Also expect to pay quite a lot for little things, things that will eventually snowball into big things. Be prepared to drop a few Euros to wash your clothes every week or so, be prepared to pay thirty Euro to pick up your house keys. Be prepared to pay extra at the counter for your bottles of water. Be prepared to even pay to walk to class. Yep, we have to put down a deposit for lockers so that we can stow our bags and walk through the library. Finding a free locker that isn’t “kaputt” is a bit of a hassle, especially when running late to class.
Just don’t look at your bank account too often. You’ll be happier that way.
Of course, Germany is RIDICULOUSLY cheap in some areas (beer for 35 cents, what up?) and generally much cheaper to live in than other countries in Europe. I think you’d have to take out a second mortgage or sell an arm to live and study in Switzerland or Norway, especially if you want to travel as widely as us German students (we do have freakin’ awesome public transport options, truthfully).
Don’t be expecting the law to operate like it does back home. You will definitely not be torrenting or even streaming any movies on Putlocker or Popcorn Time without the fear of an 800 Euro fine coming your way. It’s just not worth it while you’re here. The real kicker, though, is that a lot of Youtube videos are effectively banned here thanks to disagreements with US media companies and copyright holders.

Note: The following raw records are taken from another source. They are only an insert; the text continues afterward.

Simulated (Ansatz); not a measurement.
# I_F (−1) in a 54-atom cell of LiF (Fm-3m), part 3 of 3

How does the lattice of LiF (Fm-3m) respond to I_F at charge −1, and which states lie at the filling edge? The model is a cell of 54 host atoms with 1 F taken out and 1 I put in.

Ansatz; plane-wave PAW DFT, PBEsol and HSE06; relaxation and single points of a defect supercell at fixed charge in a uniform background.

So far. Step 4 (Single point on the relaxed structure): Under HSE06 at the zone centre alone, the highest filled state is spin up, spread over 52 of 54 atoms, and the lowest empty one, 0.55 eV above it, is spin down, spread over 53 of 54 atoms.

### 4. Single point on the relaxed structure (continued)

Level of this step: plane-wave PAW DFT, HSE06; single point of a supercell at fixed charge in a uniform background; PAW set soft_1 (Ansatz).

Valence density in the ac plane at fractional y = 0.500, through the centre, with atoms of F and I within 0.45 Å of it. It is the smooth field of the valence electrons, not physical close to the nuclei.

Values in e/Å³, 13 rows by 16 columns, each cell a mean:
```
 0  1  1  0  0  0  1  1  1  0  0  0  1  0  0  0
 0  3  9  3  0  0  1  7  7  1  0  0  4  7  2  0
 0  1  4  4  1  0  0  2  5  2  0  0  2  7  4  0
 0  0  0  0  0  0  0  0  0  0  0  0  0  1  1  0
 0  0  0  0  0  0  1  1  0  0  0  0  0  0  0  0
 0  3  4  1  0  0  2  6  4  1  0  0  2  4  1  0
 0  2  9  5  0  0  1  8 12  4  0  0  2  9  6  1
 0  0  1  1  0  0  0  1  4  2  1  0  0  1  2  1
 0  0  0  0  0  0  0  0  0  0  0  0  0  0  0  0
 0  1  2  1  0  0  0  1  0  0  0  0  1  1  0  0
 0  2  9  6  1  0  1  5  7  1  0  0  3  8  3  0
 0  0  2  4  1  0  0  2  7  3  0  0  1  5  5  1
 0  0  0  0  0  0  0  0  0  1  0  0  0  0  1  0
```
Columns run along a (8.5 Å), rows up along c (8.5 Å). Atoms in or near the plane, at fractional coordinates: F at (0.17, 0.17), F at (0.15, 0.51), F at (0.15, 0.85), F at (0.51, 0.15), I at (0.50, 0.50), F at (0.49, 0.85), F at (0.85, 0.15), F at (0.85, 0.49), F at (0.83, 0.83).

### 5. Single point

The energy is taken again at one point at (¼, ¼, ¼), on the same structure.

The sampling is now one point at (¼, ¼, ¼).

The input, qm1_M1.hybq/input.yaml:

Be sure to sort out your accommodation far in advance. I’ve known students to still be effectively homeless halfway through the semester because they took their chances with the rental market. It might not be as fancy as you wish, but student housing is generally the safest, easiest option to take. Plus, it’s not really all that bad. I do have a squealing radiator, a constantly hot pipe right next to my bed and an uncleanable floor, but all the same, I love my little room. With a bit of sprucing up you can really make it a home.
Perhaps one of the most important points I keep coming back to is that, on exchange, you will feel lonely and bored sometimes. Just don’t beat yourself up over it. You’re living and studying somewhere for six months, not backpacking without a care in the world. You don’t have to feel pressured to be exploring all the time, or taking time off from the inevitable challenges that we all face after moving away from home. Down time is important as well, and believe me, even the most adventurous and outgoing can spend days at a time watching Netflix, eating junk food and being bummed out. It happens to the best of us.
Also, get Netflix. It’s not even a question.
And while you’re at it, have a go at Tinder. Even if you’re not the most confident person (I’m definitely not) it is a great tool to make friends and interesting acquaintances who could possibly be your next tour guide or Summer/Winter romance. It’s not all about sex… though that is an option as well.
You’ll face some hardships on your exchange, that’s for sure. Leaving to explore the world doesn’t stop people from being people, mistakes from being made or hellish bureaucracy from spoiling a perfectly good morning. It’s okay to be mad. It’s okay to be upset. But, like anything, don’t let it control your life. If you find something, or someone, effecting your stay to such a degree, find your own personal way of moving past it. Write it out, talk it through, escape it. Your time on exchange, your time in beautiful, breathtaking and cold Germany isn’t going to magically make your life perfect, but it can put you on the right track. It can fill you with confidence, equip you with tools to take with you through the rest of your life and give you the opportunity to see and experience so much… if you let it.
Just know, there are ways to turn negatives into positives. The best comedians in the world are also the saddest. Hell, I’ve gone through my own shit in my life, but it’s all led up to me being here, writing these words for you.
Gute nacht, leute! All the best for your own personal journeys, trails and tribulations. And enjoy your trip!